The essence of these people from the left wing of bourgeois bohemia is that they are capable of defending the revolution only after it is accomplished and has demonstrated its permanence. In defending the yesterday of the revolution they adopt an attitude of conservative hostility to all those who are paving the road to its tomorrow. The future can only be prepared by revolutionary methods, methods as foreign to conservative bohemia as were the ideas and slogans of the dictatorship of the proletariat on the day before the October Revolution. These gentlemen remain, accordingly, true to themselves and to the social classes that created them and feed them. Furthermore, in spite of a formal veering to the left, to the "new masses" (!), their conservatism has really grown stronger, since they are leaning their backs against — not the October Revolution, no! — but against a great state as an "institution," independent of its guiding ideas and its policy. They were with Lenin and Trotsky — by no means all of them, by the way — after that they were with Zinoviev, after that with Bukharin and Rykov, now they are with Stalin. And tomorrow? Upon that they will express themselves when tomorrow has become yesterday. They have accepted every change in the governmental course as patriotic officials accept a change of uniform. There are always potential bureaucrats sitting around bohemia. These people are courtiers of the Soviet power, not soldiers of the proletarian revolution.
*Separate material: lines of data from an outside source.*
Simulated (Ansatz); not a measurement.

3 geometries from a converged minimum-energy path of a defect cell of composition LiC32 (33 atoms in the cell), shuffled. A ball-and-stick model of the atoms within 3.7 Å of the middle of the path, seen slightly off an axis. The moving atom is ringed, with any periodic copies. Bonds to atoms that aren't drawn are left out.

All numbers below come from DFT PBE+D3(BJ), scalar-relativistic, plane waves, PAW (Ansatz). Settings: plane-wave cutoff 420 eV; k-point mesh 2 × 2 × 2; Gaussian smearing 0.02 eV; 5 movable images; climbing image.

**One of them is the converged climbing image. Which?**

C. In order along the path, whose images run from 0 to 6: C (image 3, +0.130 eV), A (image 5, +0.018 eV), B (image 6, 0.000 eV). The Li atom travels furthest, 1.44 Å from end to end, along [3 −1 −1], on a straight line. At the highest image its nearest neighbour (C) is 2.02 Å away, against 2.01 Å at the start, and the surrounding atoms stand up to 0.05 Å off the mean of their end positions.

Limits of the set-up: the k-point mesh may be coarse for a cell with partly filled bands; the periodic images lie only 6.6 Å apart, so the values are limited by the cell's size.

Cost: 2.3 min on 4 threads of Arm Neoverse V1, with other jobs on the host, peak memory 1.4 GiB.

The workers' state, as a state, may have need of such characters for temporary goals, although I have always thought that the nearsighted epigones greatly exaggerated the weight of these groups — just as they exaggerated the value of the "defense" of Purcell or the "friendship" of Chiang Kai-shek. As for these characters themselves, I am ready to acknowledge that it is better to be a courtier of the Soviet power than of the oil kings or the British secret service. But the proletarian revolution would not be the proletarian revolution if it allowed its ranks to be confused with this problematical, unreliable, fickle, and vacillating crew.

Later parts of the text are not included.